March 21st, 2016 at 1:00 pm by David Farrar

From RNZ News:

The Chief Censor is considering whether to ban some of the slogans painted on Wicked Campers vans after a complaint from police.

The company's controversial slogans have previously been the subject of numerous complaints to the Advertising Standards Authority.

Wicked Campers have built up a highly successful brand marketing themselves to young people with edgy humour. I'm not saying that I find all of their slogans funny. Some of them are pretty tasteless, in my opinion. But if they want to push the boundaries of taste with their slogans and people want to travel in vans that have those slogans on them then why should the fact other people are offended by them be a reason for them to stop? 

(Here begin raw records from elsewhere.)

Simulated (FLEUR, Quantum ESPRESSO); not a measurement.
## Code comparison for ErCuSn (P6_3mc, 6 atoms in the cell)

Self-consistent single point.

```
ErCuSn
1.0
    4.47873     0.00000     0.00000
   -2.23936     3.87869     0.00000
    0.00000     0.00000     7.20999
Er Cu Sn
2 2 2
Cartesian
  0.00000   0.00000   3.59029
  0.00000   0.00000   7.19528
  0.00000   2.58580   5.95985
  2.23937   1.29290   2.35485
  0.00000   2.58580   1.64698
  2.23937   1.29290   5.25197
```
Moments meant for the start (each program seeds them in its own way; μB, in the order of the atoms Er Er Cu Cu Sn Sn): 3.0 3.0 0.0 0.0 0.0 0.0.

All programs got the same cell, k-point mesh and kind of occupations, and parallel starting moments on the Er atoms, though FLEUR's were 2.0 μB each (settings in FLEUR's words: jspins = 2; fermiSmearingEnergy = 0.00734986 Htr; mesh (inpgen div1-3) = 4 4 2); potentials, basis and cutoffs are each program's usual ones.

As I said in 2013 when reviewing Richard King's On OffenceThe Politics of Indignation  in The Listener:

King’s book is an excellent insight into the growing culture of intolerance. He does not defend those who give offence. He says they are often zealots, bigots and badmouths who should be condemned as fools. But he implies the larger fools are those who don’t condemn the threats (or actions) of violence from those offended, and those who demand censorship to prevent offensive views.

So if people are offended by the slogans, stop reading them! The problem is you, not Wicked Campers.

But back to RNZ's story:

Police said in a statement that they were also looking into the controversial slogans.

"While police understand the public concern about this issue, there are a number of complexities involved from a law enforcement perspective.

"A message may be widely regarded as offensive and inappropriate, but this does not necessarily make it a criminal matter.

Exactly. People - including Wicked Campers and the people who hire from them - have a right to be offensive if that's what they want to do. As I've said before, "We have a growing group of people who think they have a right not to be offended. All comedy has a degree of offensiveness." If the Police could arrest everyone who offends anyone else, then I'd be in a lot of trouble! After all, I do like me a joke about dwarves, Hamilton and abortion.

 Associate Minister of Tourism Paula Bennett told Morning Report she would not rule out legislating against the company, but would rather the Chief Censor dealt with the problem.

"I'm pretty determined to find an avenue to close these slogans down," she said.

No! No! No!

This is just so wrong. As John Key said back in 2008 when in full cry against the disgraceful Electoral Finance Act: "New Zealanders are sick of being told what to do. They are sick of having [Government] control every part of their life ... ."

Having Government ministers dictate what is and what is not acceptable to write on the back of a private motor vehicle is PC run mad. It's the Nanny State treating us like children. It's like being in North Korea or communist Cuba. It's the sort of thing that would drive someone to raise money from other activists and put big billboards all over the place. 

If one were so inclined.

If the company did not stop using the slogans soon, it could affect its business in New Zealand, Ms Bennett said

That should be the test. If people don't like these vans and the slogans on them, they won't rent them. But just because other people don't like reading them is no reason for the Government to try ban speech!